Dataworks Enterprise Publishing System

Dataworks Enterprise Publishing System is a full-featured platform independent publishing system.

Dataworks Enterprise Publishing System allows users to publish information via a central server to a distribution system.

Clients can use Dataworks Enterprise to directly expose data onto the distribution system using the distribution system plug-in. However, where there are a large number of users wishing to publish data or where the published data has to be combined into a small number of sources, this is achieved using the central publishing server provided. This provides system managers with better control of published data and the use of the distribution system as a whole.

The publishing system consists of two standard Dataworks Enterprise components, The Publishing Server and The Publishing Client. The Publishing Server accepts connections, using TCP virtual circuit technology, from one or more Publishing Clients. Publishing Clients monitor their local Cache for new sources. When a source application creates a source, it can mark the source to be published (see the SourceType property). The Publishing Client passes the information associated with these sources to the Publishing Server. The Publishing Server mounts the source on its local Cache, marking it to be exposed to the distribution system. In this way, the source becomes available to existing subscribers. In addition, The Publishing Server can perform a range of processes on the incoming data such as combining the data from multiple clients into a single source and applying permissions.

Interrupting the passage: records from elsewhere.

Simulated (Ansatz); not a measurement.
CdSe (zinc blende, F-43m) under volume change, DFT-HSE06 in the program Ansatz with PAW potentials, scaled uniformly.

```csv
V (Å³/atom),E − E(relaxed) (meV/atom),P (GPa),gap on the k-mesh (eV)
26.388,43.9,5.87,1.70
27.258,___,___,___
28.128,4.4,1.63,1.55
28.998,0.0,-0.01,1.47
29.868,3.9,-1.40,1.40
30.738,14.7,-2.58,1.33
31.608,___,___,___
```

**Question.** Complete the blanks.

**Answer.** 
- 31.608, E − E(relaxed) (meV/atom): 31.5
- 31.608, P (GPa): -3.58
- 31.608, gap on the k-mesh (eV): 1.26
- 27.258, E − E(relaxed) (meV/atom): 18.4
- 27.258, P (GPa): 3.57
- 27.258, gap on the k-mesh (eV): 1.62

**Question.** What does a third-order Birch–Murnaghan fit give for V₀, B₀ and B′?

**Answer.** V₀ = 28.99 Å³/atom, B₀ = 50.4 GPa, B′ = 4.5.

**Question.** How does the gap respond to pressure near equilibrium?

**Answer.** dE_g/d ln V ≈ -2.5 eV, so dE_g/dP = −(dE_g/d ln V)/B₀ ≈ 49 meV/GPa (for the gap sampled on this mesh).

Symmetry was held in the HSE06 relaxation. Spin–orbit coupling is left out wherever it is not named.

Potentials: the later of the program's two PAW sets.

The Components of Dataworks Enterprise Publishing System

The Publishing Client interacts with the underlying Cache message streams through standard COM interfaces. It takes data from the system prior to the application of local caching algorithms. As a result, The Publishing Client does not maintain separate Cache copies of data passed to the server. This considerably reduces the processing and memory overhead of this component.

Publishing User Interface

In most installations The Publishing Client and Server are launched by the launcher application and are hidden by default. When shown, via the launcher task dialog, the components display a message log. Right clicking on the message log offers the option to clear the log. In addition, The Publishing Server displays a pair of tree views of its internal content, one sorted according to its currently connected clients and the other by the sources which it has mounted. For each client, there is a list of sources to which the client is connected. For each source, there is a list of clients connected to that source and a list of permanent supported by The Publishing Server on that source. From this interface permanent items can be deleted by selected the item in question, right clicking and selecting the ‘Delete…’ option.

Modes of Operation

Dataworks Enterprise Publishing System supports both server push and client pull idioms. In server push, the source application places data in the Cache when the data becomes available to it (without waiting for a request from the client). This is useful where the content supplied by the source is fairly small and predictable or where there is no mechanism to request the data on the fly as with a broadcast feed. In the client pull idiom, the source application waits for requests for given content and satisfies those requests on the fly. This is well suited where the content set is large and there is a mechanism for retrieving the data. Most real-time services operate the latter mechanism. Sources can use both the push and pull models for their items, but an individual item is either push or pull. This is helpful where there is a source with a certain number of preloaded items, which can be pushed into the Cache and the rest are requested using client pull.

Permissions

The Publishing Server operates a permissions system to allow the administrator to control who can create or modify published items. The permissions system is based around the notions of authorisations and permissionable entities.

The Publishing Server configuration files allow the administrator to define Groups, which are collections of users, hosts or a combination. The files also define permissionable entities such as the Server, a particular source or a particular item. Each entity has an Access permission and a Create permission (except items which only have an Access permission). The Create permission indicates whether a particular group, user or host is allowed to create sub-entities from the entity. For example, the Create permission of the Server indicates who is authorised to create Sources on the server.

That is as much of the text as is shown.